0
votes

Here is my toy data, I want to calculate diff_var4.

df <- tibble::tribble(
  ~var1, ~var2, ~var3, ~var4, ~diff_var4,
     1L,    1L,    1L,    2L,         NA,
     1L,    1L,    1L,    2L,         NA,
     1L,    2L,    1L,    2L,         0L,
     1L,    2L,    1L,    2L,         0L,
     1L,    4L,    1L,    2L,         0L,
     1L,    5L,    1L,    2L,         0L,
     1L,    6L,    2L,    8L,         6L,
     1L,    6L,    2L,    8L,         6L,
     2L,    4L,    1L,    5L,         NA,
     2L,    5L,    1L,    5L,         0L,
     2L,    5L,    1L,    5L,         0L,
     2L,    6L,    2L,    8L,         3L,
     2L,    6L,    2L,    8L,         3L)
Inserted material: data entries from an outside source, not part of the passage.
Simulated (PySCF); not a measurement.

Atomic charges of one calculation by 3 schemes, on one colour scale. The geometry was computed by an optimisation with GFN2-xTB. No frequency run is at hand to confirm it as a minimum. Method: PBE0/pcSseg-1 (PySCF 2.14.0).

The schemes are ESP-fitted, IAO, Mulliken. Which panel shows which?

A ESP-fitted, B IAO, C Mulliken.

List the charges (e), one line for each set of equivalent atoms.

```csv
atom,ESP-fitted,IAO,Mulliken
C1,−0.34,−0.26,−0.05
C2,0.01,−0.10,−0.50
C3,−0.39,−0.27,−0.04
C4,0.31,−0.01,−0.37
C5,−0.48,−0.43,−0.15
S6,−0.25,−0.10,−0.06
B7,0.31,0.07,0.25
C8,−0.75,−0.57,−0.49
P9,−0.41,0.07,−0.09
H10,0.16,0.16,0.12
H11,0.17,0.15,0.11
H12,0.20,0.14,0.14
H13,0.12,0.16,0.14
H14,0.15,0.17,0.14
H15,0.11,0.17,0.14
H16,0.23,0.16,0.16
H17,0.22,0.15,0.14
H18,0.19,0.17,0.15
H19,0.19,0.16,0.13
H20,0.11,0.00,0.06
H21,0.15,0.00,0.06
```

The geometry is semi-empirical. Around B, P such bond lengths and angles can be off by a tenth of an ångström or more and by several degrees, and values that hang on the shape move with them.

var1 to var4 are input and I need to calculate diff_var4 so that

condition 1: for every var1, if var3 is 1 and var2 is min var2, then diff_var4 is var4 - previous(var4) for the number of observations for which the var2 remains the same.

condition 2: for every var1, if var3 changes, then diff_var4 is var4 - previous(var4) for the number of observations for which the var2 remains the same.

I started with

df %>% group_by(var1) %>% 
  mutate(diff_var4 = var4-lag(var4))

but can't get the desired diff_var4 with NA in the 2nd row, 6 in the 8th row, and 3 in the last row!

How can I calculate diff_var4, preferably with tidyverse solution?

1

1 Answers

0
votes

The following has solved the problem:

df %>% group_by(var1) %>% 
  mutate(diff_var4 = var4-lag(var4)) %>%
  group_by(var1, var2) %>% 
  mutate(diff_var4 = max(diff_var4))

Still open to other solutions, if you have any.